“My art is about perspective—shifting it, questioning it, and sometimes even surrendering it. Through light, geometry, and silence, I try to distill emotion into form.”

EARLY SPARKS
I was an only grandchild, living with my parents and grandparents, quiet and eager to please, and happiest with a pencil in my hand. My father, a Sunday painter, gave me my first crayons and coloring books. I wasn’t just entertained… I was in another world.
As long as I had something to draw with, the world around me disappeared.
When I was eight, he guided me through my first oil painting — a beach scene copied from the Saturday Evening Post — teaching me how to grid a picture and mix colors. That moment changed everything.
I was hooked.


DETOURS AND DETERMINATION
Life shifted when my parents divorced when I was nine. My father’s influence in my art became occasional, though he still whisked me off to the National Gallery of Art now and then, pointing excitedly at the Impressionists. By the time I was twelve, Monet, Pissarro, and Van Gogh felt like old friends.
All through junior high and high school, I loaded up on every art class available. When it came time for college plans, I begged for art school — MICA (Maryland Institute College of Art), RISD (Rhode Island School of Design), or somewhere I could be surrounded by creative people.
My mother had other ideas.
She feared artists were wannabe hippies who drank too much and lived on the streets. She wanted college, a degree, and her sorority for me.
ANSWERING THE CALL
So, trying to keep the peace, I agreed to Syracuse University as a home economics major — thinking maybe I could decorate interiors.
After three semesters of resisting destiny, I marched myself into the Fine Arts School and changed my major to fashion illustration. It felt like coming home.
After graduation, I stayed in Syracuse and became an illustrator for Chappell's department store. My art director was exceptional ... I learned to render clothing, jewelry, and household objects with detail and elegance. Those skills became the foundation of my still life paintings years later.

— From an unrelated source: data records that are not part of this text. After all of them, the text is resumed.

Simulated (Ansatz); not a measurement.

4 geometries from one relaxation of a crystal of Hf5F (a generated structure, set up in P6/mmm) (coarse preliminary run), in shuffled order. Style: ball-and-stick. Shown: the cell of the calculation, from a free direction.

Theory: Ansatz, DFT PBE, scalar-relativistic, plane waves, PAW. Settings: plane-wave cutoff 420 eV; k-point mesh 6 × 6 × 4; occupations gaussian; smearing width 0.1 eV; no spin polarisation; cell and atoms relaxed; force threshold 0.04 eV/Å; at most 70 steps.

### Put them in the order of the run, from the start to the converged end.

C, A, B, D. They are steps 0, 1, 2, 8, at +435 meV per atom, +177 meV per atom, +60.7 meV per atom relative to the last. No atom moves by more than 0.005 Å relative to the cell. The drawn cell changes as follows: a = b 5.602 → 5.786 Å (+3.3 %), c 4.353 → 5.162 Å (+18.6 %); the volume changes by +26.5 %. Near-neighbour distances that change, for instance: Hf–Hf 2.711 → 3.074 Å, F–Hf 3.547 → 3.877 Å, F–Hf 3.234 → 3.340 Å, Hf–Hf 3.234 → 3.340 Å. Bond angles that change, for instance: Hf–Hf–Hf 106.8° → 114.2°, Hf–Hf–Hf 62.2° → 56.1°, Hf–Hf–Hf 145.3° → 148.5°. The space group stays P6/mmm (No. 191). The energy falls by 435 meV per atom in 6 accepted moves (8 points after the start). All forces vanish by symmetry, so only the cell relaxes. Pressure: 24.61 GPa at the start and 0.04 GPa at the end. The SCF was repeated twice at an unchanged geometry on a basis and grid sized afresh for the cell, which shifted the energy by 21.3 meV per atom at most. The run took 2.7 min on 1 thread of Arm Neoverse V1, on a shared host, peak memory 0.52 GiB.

THE WANDERING ILLLUSTRATOR
When I lived in Syracuse in the early 60's, the only artists in town were the ones that did the illustrations for the department store ads in the newspapers. There was no such thing as a commercial art gallery. I didn't know such a thing even existed.
When I returned to the Maryland suburbs, I took every illustration job that came along. I sometimes joke that I illustrated everything from satellites to toilet seats — which is true!
I was working… but the dream was still waiting in the wings.
FINDING THE LANDSCAPE, AND ME
After numerous jobs as an illustrator, graphic artist, and advertising director, I finally decided it was time to follow my dream of being a painter.
I settled down and moved to the countryside in central Maryland and fell in love with the rolling hills, historic villages, and the barns and farms.
I started teaching in my studio, participated in numerous outdoor fairs and mall shows, was represented by several prestigious galleries, and began entering national shows.
The pieces of my life were finally fitting together.


ARTS FOR THE PARKS
One day I spotted an ad in American Artist Magazine for the National Arts for the Parks competition. I’d been painting along the C&O Canal for years, and I thought:
“I can do that!”
All entries had to be 18x24, unsigned, and shipped to Jackson Hole for judging. Over 2,000 paintings were entered. When they called to say my painting “Lock 4 on the C&O Canal” was accepted as a TOP 100, I nearly fell to the floor..
I flew to Wyoming for the awards ceremony...a magical experience surrounded by incredible artists and breathtaking scenery. It was the affirmation I didn’t even know I needed.
FROM PAINTER TO AUTHOR
That painting in Jackson Hole, plus several more of mine that had been in the TOP 100, caught the attention of an editor at North Light Books, who included two of my works in Art From the Parks. Soon after, she invited those featured artists to propose their own instructional books.
Once again… I said: “I can do that!”
I submitted a storyboard based on plein air workshops I’d been teaching — and three days later, it was accepted.
My book 14 Formulas for Fabulous Landscape Paintings was published in 2004, later retitled Secrets to Composition — now in its 9th printing and even translated into Chinese.
It remains one of my proudest achievements.


STILL LEARNING, STILL EXCITED
Since then, the joy has continued — plein air workshops, national shows, gallery representation, and most recently, becoming a Signature Member of Oil Painters of America.
The tools have changed a bit since those first crayons, but the feeling hasn’t.
Painting still gives me the same thrill it did when I was eight years old.
Thank you for reading my story.
If something in it connected with you — the love of nature, the pull of creativity, or simply the idea of finding your path — I’m grateful.
Art has always been my way of sharing beauty, memory, and place.